The software has been prepared as a Maven project in the IntelliJ IDEA IDE.
We recommend cloning the repository and opening the provided project files in IntelliJ IDEA.
To run a quick example, one can build a JAR artifact and progress the MTL formula always ( not p -> (eventually [0,100] ( always [0,10] p ) ) ) with a MAX_NODES value of 180 as follows:
$ java -Xms50g -Xmx50g -jar jprogressor.jar "output.csv" "false" "1" "180" "20" "always ( ( p ) or (eventually [0,100] ( always [0,10] p ) ) )"This will generate log data in the output.csv file.
The jprogress implementation in its current form does not yet provide an interactive mode using for example a command-line interface. It is best regarded as a library. To perform partial-state progression, one needs to provide an MTL formula, a stream generator, a progression strategy, and optional strategy-associated parameters. The jprogress implementation will use the stream generator to generate a sequence of states, which it uses to progress the provided MTL formula. The progression strategy determines how the progression graph is constructed and maintained over time. We recommend using the LEAKY progression strategy, as described in the KR extended abstract.

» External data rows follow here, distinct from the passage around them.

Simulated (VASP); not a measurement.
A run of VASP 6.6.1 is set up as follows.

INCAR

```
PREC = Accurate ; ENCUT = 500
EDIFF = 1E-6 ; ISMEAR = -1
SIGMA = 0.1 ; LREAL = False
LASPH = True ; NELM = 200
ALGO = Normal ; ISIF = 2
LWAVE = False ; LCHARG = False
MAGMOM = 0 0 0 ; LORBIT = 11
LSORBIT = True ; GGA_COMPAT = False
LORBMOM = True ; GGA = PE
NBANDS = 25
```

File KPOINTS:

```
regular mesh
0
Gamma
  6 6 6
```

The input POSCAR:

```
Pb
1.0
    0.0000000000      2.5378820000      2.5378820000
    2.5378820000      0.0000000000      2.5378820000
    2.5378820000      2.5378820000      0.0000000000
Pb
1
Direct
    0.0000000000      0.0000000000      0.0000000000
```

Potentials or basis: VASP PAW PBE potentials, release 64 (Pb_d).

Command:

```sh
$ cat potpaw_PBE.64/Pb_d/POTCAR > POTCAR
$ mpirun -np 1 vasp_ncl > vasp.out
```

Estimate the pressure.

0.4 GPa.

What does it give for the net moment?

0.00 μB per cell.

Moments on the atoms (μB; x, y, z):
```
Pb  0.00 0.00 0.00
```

As an example, we illustrate how one can reproduce the results shown in the KR extended abstract, where we measure the time to termination and the leaked probability at termination for a varying MAX_NODES value.
Note that MAX_NODES represents the maximum size of the progression graph in terms of vertices at the end of a progression step.
The first step is to construct a ProgressorFactory:
// Construct a progressor factory
ProgressorFactory pf = new ProgressorFactory();
pf.setMaxNodes(maxNodes);
pf.setMaxTTL(ttl);This sets the MAX_NODES and MAX_TTL values to maxNodes and ttl.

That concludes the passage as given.